KANSAS CITY, Mo. (AP) — Kansas has agreed to pay $1.1 million to a man who spent 17 years in prison after being wrongfully convicted of a robbery that he says was committed by someone who looks just like him.
Kansas Attorney General Derek Schmidt said Tuesday that a settlement was reached Monday with 42-year-old Richard Anthony Jones of Kansas City, Missouri.
Schmidt said Jones is the first person to agree to a settlement payout under a new state law that provides compensation to people who are wrongly imprisoned. Two other mistaken conviction lawsuits are pending in Kansas.
“We are committed to faithfully administering the new mistaken-conviction statute the legislature enacted,” Schmidt said in a news release. “In this case, it was possible on the existing record to resolve all issues quickly, satisfy all of the statute’s requirements, and agree to this outcome so Mr. Jones can receive the benefits to which he is entitled by law because he was mistakenly convicted.”
Eyewitness testimony sent Jones to prison for an attack and robbery in the parking lot of a Walmart in Roeland Park, Kansas. No physical evidence linked Jones to the crime, and he always maintained his innocence. He was freed after supporters found evidence that another man who looked just like him lived near the Walmart.
“We are absolutely very happy by the result,” said Tricia Bushnell, the executive director of the Midwest Innocence Project, which helped represent Jones. “This is why we’ve all worked so hard to get compensation in the state of Kansas. This will allow Richard to start to rebuild his life after the years that were taken, and that means a lot.”
His lawyers with the Midwest Innocence Project and the Paul E. Wilson Defender Project at the University of Kansas presented the other man at a June 2017 hearing. After the victim and witnesses withdrew their identification of Jones, Johnson County District Judge Kevin Moriarty ordered Jones’ release. While not saying the other man committed the crime, Moriarty found that based on the new evidence, no reasonable juror would have convicted Jones. The other man, known as “Ricky,” testified at the hearing that he did not commit the robbery.
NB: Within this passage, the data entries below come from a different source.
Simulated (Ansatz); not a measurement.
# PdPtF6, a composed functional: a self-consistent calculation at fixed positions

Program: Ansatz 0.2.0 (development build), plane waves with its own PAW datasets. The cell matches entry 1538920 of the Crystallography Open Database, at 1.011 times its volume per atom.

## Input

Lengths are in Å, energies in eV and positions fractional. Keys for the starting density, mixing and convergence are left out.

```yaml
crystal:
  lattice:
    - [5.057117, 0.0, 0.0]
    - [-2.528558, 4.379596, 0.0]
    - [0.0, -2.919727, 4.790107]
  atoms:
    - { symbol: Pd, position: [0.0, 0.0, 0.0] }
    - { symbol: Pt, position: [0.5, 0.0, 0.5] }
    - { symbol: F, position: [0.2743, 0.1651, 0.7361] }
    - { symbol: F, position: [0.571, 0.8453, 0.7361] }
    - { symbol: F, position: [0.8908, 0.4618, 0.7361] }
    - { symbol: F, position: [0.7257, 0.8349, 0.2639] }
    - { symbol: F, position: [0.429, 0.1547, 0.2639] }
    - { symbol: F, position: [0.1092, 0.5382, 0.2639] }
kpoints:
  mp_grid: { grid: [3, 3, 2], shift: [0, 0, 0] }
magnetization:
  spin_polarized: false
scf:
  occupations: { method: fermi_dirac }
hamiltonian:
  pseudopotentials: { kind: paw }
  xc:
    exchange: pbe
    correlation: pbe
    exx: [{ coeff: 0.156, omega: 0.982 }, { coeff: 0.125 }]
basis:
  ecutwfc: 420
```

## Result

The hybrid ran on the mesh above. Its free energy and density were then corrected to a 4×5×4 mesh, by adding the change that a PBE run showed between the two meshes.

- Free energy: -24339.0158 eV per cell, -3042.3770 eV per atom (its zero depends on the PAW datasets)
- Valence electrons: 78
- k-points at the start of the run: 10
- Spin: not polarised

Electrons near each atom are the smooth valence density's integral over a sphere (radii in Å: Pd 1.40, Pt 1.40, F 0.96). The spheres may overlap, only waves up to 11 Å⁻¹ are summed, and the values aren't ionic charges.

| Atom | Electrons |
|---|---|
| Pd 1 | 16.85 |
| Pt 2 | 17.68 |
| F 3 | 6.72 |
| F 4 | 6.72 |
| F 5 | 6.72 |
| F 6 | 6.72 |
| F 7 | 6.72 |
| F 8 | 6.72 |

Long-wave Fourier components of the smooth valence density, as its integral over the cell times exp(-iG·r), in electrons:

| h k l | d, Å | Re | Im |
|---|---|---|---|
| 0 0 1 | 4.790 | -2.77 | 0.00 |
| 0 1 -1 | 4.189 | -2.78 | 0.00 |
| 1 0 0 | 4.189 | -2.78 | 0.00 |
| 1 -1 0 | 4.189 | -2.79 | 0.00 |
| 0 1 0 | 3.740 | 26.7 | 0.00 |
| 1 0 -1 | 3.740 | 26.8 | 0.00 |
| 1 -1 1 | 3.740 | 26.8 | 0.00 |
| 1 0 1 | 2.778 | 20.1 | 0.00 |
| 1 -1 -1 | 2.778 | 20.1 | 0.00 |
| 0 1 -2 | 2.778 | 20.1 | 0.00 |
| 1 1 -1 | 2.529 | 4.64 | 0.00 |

Investigators focused on Jones after his picture was picked out of a police database three months after the crime by a man who admitted he was on drugs during his only encounter with Jones, according to court documents filed by the defense. Jones’ lawyers argued the lineup of photos shown to the victim and other witnesses was “highly suggestive,” with Jones’ picture the only one of six photographs that resembled the description of the robbery suspect.
Under the settlement, Jones was granted a certificate of innocence and will receive counseling and health care through the state for two years. The settlement requires final approval by a state council.